Perhaps there is a lingering scent of bird wings and honey bees and butterflies about it. Perhaps the nutty paws of squirrels have left remnants behind. And there might be the dusky tang of fallen leaves within it, too.
It is an old, worn, cement-rough bird bath that stands to one side of my front yard. And throughout the seasons I see a variety of creatures hanging out there – resting, drinking, bathing, refreshing, all sharing it with one another.
All spring and summer, I try to tip it out regularly, spilling its used contents and filling it up again from the hose or watering can. But come autumn and into winter, I tend to neglect it woefully, letting the sun and wind and rain have their way with it. But none of this seems to matter to its visitors.
Even cat Tuppence will often balance on its edges, drinking from it. Dogs stand on tip toes, dipping their tongues in and out, lapping away. They all blatantly ignore the fresh water bowls placed throughout the house and on porches and paths (where I seem to think animals ought to drink) prefering instead to indulge in the often dark, murky year-round pool of communal participation and left-behinds of the birdbath.
I supose there must be some natural wisdom for this intriguing practice. Although it may be just the simple act of sharing that’s important. But I’d like to believe that within its shallow pool – through the unique shared experience of it – the visiting creatures somehow “taste” the very lives of each other. Perhaps it even helps create a sort of belonging to one another.
Perhaps they can taste and smell and come to know each other’s current states of being – their contentedness, their sense of freedom, their lightness of heart, along with their vulnerabilities, their fears, their wounds and broken places. I suspect it may be like when we tell each other we must walk a mile in another’s shoes. But I wonder how often we actually do that. How often do we actually invite each other to come along and trade shoes and walk our different paths together? How often do we take turns drinking from each other’s wells with shared cups? (And are we inclined to use our good china? Or something disposable? Or are we meant to use our bare hands?)
I remember hearing once about an army chaplain who was asked by desperate men fighting a desperate war – on the very front lines, under heavy fire, in trenches that were filled with muck and mud and cold – to bless them and to please give them communion. But the chaplain had no communion service with him. And so he used a rusty old drinking cup that he found in his pocket, and water from his canteen. Because, in the end, it was the intentionality and the shared experience itself that mattered. Not the cup. It was all about the sense of belonging to that moment together, belonging to each other and to something greater than themselves. Not unlike my crusty old birdbath.

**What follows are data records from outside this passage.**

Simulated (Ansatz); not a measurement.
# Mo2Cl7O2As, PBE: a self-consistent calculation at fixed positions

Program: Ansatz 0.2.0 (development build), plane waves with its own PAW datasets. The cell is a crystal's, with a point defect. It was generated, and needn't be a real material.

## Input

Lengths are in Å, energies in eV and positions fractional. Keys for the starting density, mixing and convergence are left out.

Now, at this special time of year, it reminds me of yet another story, from over two thousand years ago. A story in which we are told that it also didn’t matter very much about the spiffiness of a place where a baby was about to be born. We remember how the father did his best to get him into a nice comfy inn, and the mother brought along clean clothes and bedding for him. But, in the end, his head rested on borrowed hay in the corner of an old barn with a bunch of mucky farm animals hanging about and looking on. I suspect that they, too, might have balanced on tiptoe, and quietly sniffed and sipped and tasted that warm and homely shared experience – a shared experience of belonging to the moment and to each other and to something greater than themselves.
And in those silent moments of sentient belonging … tumble-down barn, tin cup, brown rainwater, and all … there was goodwill and there was peace.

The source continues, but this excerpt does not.